People like Levine are now at the center of yet another cultural firestorm being wrought by the Obama administration. The central question: “Does Richard Levine have a right, a constitutionally-protected RIGHT, to use female bathroom or other hygienic facilities because he identifies as female?”
The Obama Department of Justice has announced that the federal government will (once again) sue one of its own states. North Carolina had the nerve to say, “No. The Richard Levines of the world do not have that right.”
Obama is already seeking to cut off federal funding to North Carolina but that’s not enough. Attorney General Loretta Lynch is also saying schools and other entities in North Carolina could face legal action or loss of funding for complying with their own state’s laws!
How did we get here?
President Obama and AG Lynch seek to force a state to recognize cross-dressing men as women and presumably cross-dressing women (if there are any) as men through a gross re-interpretation of the 1964 Civil Rights Act.
The U.S. Justice Department is now doing what it said in 2006 it would not do. In 2006 (and prior) DOJ claimed that Title VII of the federal Civil Rights Act, which bans sex discrimination, does not protect against workplace discrimination on the basis of “gender status.” Not “gender” but “gender status.” What, exactly, is “gender status”? There used to be no question about “gender status.” We were either one or the other.

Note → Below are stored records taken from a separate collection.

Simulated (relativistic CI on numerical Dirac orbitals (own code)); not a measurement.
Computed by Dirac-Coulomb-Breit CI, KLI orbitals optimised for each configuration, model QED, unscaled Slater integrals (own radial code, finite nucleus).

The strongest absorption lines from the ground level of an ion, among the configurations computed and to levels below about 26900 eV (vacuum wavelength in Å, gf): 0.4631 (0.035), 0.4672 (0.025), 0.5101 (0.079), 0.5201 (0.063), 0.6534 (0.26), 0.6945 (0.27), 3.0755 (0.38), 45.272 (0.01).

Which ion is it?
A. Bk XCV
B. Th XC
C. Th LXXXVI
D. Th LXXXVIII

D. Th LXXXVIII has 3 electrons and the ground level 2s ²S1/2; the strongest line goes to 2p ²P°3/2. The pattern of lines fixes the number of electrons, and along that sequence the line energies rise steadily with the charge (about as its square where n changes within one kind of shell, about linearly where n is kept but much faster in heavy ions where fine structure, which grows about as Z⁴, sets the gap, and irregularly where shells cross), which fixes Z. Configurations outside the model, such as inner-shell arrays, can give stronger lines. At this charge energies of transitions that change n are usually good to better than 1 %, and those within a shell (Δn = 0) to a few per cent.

That was then, this is now.
For unexplained reasons, what the DOJ saw as correct legal interpretation of our laws a few years ago, it has now pulled a complete 180 and shifted its view to the opposite end of the spectrum. That transformation began with a memo issued by former Attorney General Eric Holder in which he described the DoJ as assuming “the most strict interpretation of the law” possible.
Holder’s memo was part of a broader Obama administration effort to introduce entirely new categories of “gender status.” Such as “gender confused”, “gender unsure”, “gender transient”, “gender fluid”, “genderqueer”, “gender binary” and other thoroughly confusing such “statuses.”
This new interpretation of the 1964 Civil Rights Act means the federal government/DoJ will be able to bring legal claims on behalf of cross-dressing/transgender people who say they’ve been discriminated against.
A gender unsure/gender confused/gender-cross-identifying/gender transient man like Dr. Levine can run to the U.S. Department of Justice and say, “I believe I’m a woman and they won’t let me take showers in the woman’s showers!” The United States government can take up his case, drag you and your company into court, force you to spend heaven knows how much to defend yourself and in the end there’s a good chance you’ll lose as the 1964 Civil Rights Act is one strong, enduring piece of precedent. Good luck beating it even in this “re-interpreted” form.
Obama is trying to force a state to comply with his wishes and not allow the people of that (or any) state to govern themselves and make their own rules. If a state today, how long until everybody else — private employers, schools, churches, etc. are in like fashion brought under the thumb of our supreme leader?